This aint no library, kid.
  • "This ain't no library, kid."
Sarah Weinman over at Daily Finance takes note of a very interesting patent filing by Amazon that could require customers to pay to preview books:

One example cited in the patent application was of a customer who paid $1 to preview a book by Stephen King. After deciding to buy the book, the customer would then pay $1 less on another book of his. Alternatively, if the customer decided to preview enough Stephen King novels such that he or she had paid the equivalent of Amazon's discounted price for a King hardcover title, that book would, in effect, be free for the customer.

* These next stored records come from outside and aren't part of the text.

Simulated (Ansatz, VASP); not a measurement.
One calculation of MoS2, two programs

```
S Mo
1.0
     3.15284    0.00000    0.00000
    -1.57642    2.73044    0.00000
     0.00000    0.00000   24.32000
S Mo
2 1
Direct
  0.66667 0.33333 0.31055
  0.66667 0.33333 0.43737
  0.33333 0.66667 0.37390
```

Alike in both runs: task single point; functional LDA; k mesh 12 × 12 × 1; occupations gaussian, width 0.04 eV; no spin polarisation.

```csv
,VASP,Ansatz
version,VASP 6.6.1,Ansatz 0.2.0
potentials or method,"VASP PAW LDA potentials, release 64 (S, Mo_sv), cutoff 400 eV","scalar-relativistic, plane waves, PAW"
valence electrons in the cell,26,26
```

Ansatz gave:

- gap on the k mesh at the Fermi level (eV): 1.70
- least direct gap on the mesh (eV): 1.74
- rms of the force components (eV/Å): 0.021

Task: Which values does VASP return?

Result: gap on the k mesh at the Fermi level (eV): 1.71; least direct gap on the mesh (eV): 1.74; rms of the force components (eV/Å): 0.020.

Patents often don't actually come to anything, and let's hope for Amazon's sake that this is one of those times. Ms. Weinman floats the theory that Amazon is planning this in response to publishers who fear that pirates are abusing the preview feature in order to read books for free. This sounds like a good theory to me (as far as I'm concerned, any theory that involves the words "publishers," "technology," and "fear" is probably going to be right).

And it's completely ridiculous. Are publishers going to create a device that will keep people from reading entire books while sitting in comfy chairs at bookstores, too? The kinds of people who will take the time and effort to read a book for free using Amazon's preview feature are not the kinds of people who will buy the books anyway. They will take what they can get for free. If Amazon enacts this paid preview system, all it will do is cut—maybe deeply cut—into Amazon's profit margin.